I finished a new painting yesterday, “Romeo and Juliet.” It has kind of a New Yorker cover look to it. It emerged from a starting pattern of abstract squares that I painted to use up the paint left over from “Owl Creek.”

For I think the first time, I did the whole one-point perspective thing, drawing lines to the vanishing point, so as to determine the lines of the buildings’ edges. Unless you have buildings or streets or other man-made structures, you can get along pretty well without formal perspective most of the time.

Dig how Romeo has the Moon inside his room!

The composition is inspired by Wayne Thiebaud’s street scenes of the 1980s, not that I’d care to compare our work side to side! Something very cool about Thiebaud is that he goes beyond Renaissance perspective and uses multiperspective, that is, he has different parts of his paintings be converging in on totally different vanishing points.

My friend Jon Pearce came over to paint with me…he’s new to the game, but he had fun. He called his picture “Encroaching Weirdness,” picking that phrase from something I said.

On a different front, here’s a video segment of Bill Gosper giving a computer-animated talk on some of his discoveries on topics such as pi, the Pythagorean theorem, and cosmically large simulations of the Game of Life. The sound quality totally eats it—failing to capture the cracked, manic energy of the G-man’s voice—but the graphics are lovely.

Gosper, by the way, was the very first person to be giving talks like this, all the way back in the early to mid 1980s. At that time nobody but him had the ability to throw mathematical graphics onto the big screen. He used to use a computer projector called Light Valve, which painted its pictures with jets of dyed spermaceti whale oil inside a tube illuminated by an arc-light…I kid you not.

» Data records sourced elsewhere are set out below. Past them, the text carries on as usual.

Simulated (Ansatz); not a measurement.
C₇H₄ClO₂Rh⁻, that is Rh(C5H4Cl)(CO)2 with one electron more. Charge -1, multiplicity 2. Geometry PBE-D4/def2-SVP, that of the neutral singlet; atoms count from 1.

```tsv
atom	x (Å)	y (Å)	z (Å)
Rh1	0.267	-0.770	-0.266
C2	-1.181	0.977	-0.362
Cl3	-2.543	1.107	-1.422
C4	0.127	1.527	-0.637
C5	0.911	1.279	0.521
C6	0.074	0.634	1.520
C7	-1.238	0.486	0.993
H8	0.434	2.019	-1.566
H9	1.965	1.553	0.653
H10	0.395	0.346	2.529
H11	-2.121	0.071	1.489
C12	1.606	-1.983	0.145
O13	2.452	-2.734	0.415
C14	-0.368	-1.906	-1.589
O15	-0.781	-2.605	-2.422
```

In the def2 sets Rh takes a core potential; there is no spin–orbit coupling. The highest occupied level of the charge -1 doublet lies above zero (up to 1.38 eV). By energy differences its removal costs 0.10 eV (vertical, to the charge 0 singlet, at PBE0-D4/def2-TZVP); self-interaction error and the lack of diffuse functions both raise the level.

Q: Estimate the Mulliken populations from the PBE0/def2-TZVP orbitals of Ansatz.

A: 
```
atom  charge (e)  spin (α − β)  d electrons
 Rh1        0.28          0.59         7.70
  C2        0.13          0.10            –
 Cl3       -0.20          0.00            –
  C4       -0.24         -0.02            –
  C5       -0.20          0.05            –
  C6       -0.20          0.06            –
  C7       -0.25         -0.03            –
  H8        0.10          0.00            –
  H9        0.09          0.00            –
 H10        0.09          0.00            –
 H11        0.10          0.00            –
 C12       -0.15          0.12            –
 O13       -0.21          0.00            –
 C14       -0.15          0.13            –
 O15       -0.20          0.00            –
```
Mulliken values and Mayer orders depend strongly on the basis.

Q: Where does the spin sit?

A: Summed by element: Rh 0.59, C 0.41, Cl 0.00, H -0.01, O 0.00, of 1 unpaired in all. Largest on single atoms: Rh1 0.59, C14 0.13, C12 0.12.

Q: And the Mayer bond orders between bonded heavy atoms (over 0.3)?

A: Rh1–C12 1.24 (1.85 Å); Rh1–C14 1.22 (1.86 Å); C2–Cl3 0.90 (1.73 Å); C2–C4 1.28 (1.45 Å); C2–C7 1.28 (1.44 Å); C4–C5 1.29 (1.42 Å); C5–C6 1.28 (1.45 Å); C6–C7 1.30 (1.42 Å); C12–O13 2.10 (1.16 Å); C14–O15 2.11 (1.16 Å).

I really enjoy getting away from the computer and just smearing the paint around. Jon took this picture of me, note that it’s a slightly earlier version of the painting.

One more link: Fellow computerist and artist Robert X. Cadena turned me onto his image-rich blog.

3 Responses to ““Romeo and Juliet””

  1. Steve H Says:

    Cool painting – first time I’ve seen Romeo looking down at Juliet. And that inconstant moon is enough to make you swear. The perspective is nice, too.

  2. Rudy Says:

    Here’s the abstract pattern that I started “Romeo and Juliet” with.

  3. Deb Newton Says:

    Rudy! I love what you did with that painting! And the photo of you with it is wonderful. Good job!